There are also a few articles that are thinly veiled affiliate spam. For example, the ShelfJoy links about books that Aaron Swartz and David Bowie loved fall into this category. They get called out in the comments for being very low-effort lists of Amazon affiliate links.
I have a hard time imagining others triggering any sort of hidden flag threshold. I obviously think that Reverse Engineering the Hacker News Ranking Algorithm falls into that category, but what about “Python Fire”? A new, useful open source project that was met with glowing praise in the comments? Take a look at the first sentences of some of the comments: “Convenient.”, “Some libraries just seem obvious in retrospect.”, “Looks great!”, “Looks pretty good.”, and “Looks fantastic.”. That just really doesn’t seem like a recipe for heavy flagging.
The “Investor to Airbnb CEO” post is the only one on the list that pertains to a Y Combinator company. I read through the comments to get a feel for the tone and how much controversy there was. As a whole, they’re fairly critical of the CEO. Take a look at the top comment.
I find this to be a very respectful comment that highlights the positive role that Y Combinator plays in the startup community while also explaining why that translates into it having some responsibility for taking a stance against unethical behavior. That said, it’s clearly critical of how Y Combinator has responded to controversies regarding the ethics of their companies.
There was another part of the comment that I found a bit chilling though: “I am looking forward to see[ing] constructive debate around this topic in the comments.” Did a moderator really read that and then disappear the story? This might just be an unfortunate coincidence caused by some flagging threshold but the pattern looks strikingly similar to that of my own post. It was on the front page for about 20 minutes, was getting rapidly upvoted, and then suddenly dropped hundreds of positions in the rankings.

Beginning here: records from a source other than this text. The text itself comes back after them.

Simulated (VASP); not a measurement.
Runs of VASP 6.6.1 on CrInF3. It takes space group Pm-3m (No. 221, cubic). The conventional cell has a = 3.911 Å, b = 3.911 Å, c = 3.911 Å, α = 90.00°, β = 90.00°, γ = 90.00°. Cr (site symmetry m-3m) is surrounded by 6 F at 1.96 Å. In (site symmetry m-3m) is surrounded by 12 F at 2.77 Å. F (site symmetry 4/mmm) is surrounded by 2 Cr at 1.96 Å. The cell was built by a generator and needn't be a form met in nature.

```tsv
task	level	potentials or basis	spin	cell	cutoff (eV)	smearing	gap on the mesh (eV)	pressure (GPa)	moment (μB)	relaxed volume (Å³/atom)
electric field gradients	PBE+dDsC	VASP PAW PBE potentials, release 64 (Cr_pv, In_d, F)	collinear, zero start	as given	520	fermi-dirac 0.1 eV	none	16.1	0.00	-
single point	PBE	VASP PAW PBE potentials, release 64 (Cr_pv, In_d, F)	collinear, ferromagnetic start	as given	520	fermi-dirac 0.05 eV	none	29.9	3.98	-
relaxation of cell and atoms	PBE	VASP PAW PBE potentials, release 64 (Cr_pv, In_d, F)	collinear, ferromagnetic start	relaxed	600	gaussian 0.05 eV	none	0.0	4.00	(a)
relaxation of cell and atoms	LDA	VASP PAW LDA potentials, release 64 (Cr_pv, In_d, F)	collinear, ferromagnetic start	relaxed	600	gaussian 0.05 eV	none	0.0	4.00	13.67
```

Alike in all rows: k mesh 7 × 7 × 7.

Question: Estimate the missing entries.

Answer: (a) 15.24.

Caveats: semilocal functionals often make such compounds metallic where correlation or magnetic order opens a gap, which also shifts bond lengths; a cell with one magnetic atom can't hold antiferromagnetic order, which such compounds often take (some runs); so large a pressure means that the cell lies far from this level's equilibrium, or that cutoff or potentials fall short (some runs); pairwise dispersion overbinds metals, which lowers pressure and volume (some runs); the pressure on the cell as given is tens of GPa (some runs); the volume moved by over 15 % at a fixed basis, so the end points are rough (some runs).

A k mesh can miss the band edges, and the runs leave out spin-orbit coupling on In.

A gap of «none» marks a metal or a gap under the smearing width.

The penalty was then reversed shortly after but it was off the front page at that point. The submission never got a fraction of the attention that it would have received otherwise (though it did briefly rise back on to the front page after this).
I’m very curious to hear some other people’s opinions on this. Were these stories removed automatically or was there moderator intervention? If you think it was the moderators then do their intentions make sense to you? I don’t want to jinx things but… I am looking forward to seeing constructive debate around this topic in the comments.